Event Bus Ownership Onboarding

Topics

  • Helps address “Asynchronous beats Synchronous

  • What is an event bus?

    • De-coupling logic in different parts of the Open edX deployment to asynchronously take action without having two parts know about each other.

    • De-coupling of two services is pretty fundamental. A service can emit events and others could consume it without knowing much about the source.

    • Having a way for data to get out of a service without creating a strong link/dependency between the services.

    • More centralized location for data storage independent of what service produced the data. Standardizing push/pull of data between services without designing a bunch of APIs and dependency cycles.

    • A way to standardize on how we’re announcing events and a consuming them. A framework we can build learnings into so we don’t need to keep re-inventing them.

  • Questions

    • What are the source of truth?

      • Event Sourcing - Events are the source of truth, send the event first and then materialize it into any database that wants it, including the producer of the event.

      • DB Sourcing - The source service’s SQL database is the source of truth and events should be close to that but not guaranteed to be true if it disagrees with the DB.

        • This is what we’re gonna go with to start, because this is what we have right now.

        • We’ll need to handle various situations as a result of this choice to ensure that consuming services can still stay consistent with the source.

    • How can we avoid accidentally getting eventual consistency when we are actually assuming a stronger consistency?

      • Eventually consistent - Data is not update immediately for everyone.

      • Immediately Consistent - Reads after writes contain the new data.

      • For communication that is already happening between services we’re already at eventual consistency, this question will have to be asked each time we move an app out of a service, in which case it will depend on the product needs.

        • We’re not gonna have answers on this for a while and will run into it more as we go.

        • Onboarding of new producers/consumers should involve review, maybe with a checklist, so that we can head off anti-patterns or common pitfalls

          • We should also have a reference document for how to think about code changes relating to event buses, condensing expert knowledge. For example, in DBs you want to think about transactionality and 1+N problems and in caches you want to think about key invalidation and thundering herd problems… what special things do people need to consider for event buses?

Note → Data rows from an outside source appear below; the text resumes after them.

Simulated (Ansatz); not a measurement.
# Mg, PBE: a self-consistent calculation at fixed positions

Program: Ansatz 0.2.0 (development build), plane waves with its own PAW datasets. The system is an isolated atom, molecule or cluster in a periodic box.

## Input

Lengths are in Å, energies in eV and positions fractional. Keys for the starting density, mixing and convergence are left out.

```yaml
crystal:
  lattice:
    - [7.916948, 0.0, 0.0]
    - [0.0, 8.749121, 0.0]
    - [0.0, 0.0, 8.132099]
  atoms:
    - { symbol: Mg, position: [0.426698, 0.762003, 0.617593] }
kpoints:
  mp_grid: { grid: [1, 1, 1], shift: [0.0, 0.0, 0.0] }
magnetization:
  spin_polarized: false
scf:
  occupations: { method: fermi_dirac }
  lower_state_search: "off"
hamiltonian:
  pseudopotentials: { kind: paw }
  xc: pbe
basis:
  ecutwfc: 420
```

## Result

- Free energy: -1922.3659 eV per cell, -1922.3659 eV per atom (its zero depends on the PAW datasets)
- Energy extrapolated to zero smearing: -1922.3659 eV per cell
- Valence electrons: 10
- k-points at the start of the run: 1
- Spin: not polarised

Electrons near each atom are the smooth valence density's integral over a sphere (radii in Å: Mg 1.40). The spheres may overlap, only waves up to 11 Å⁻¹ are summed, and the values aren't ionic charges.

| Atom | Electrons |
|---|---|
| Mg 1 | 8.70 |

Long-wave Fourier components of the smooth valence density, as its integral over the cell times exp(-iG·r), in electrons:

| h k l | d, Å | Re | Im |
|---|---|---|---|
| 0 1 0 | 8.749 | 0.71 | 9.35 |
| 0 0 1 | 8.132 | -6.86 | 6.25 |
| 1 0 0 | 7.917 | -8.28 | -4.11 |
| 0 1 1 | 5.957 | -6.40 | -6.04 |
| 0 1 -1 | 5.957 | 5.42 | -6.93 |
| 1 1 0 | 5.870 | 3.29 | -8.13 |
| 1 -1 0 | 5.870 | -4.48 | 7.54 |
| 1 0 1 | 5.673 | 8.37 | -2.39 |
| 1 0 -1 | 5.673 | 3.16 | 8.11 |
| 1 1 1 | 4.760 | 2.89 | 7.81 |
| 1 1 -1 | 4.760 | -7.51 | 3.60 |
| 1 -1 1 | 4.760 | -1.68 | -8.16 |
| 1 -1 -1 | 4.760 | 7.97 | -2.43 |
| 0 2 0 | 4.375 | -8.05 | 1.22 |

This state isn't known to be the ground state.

    • How important is it that all messages get delivered? (message delivery guarantees)

      • The level of guarantee will depend on the message and what you need for a given scenario.

        • At-least Once

        • At-most once

        • Exactly Once

    • Are there things a service should not do with a message?

      • Like don’t immediately call back the source service.

      • Yes, but we don’t know most of them right now. We can read-up on existing best practices to help ourselves level up.

    • What about managing DB transactions and events?

      • Just as with Django signals, we’ll likely want to use on-commit to send the event (possibly with some rare exceptions)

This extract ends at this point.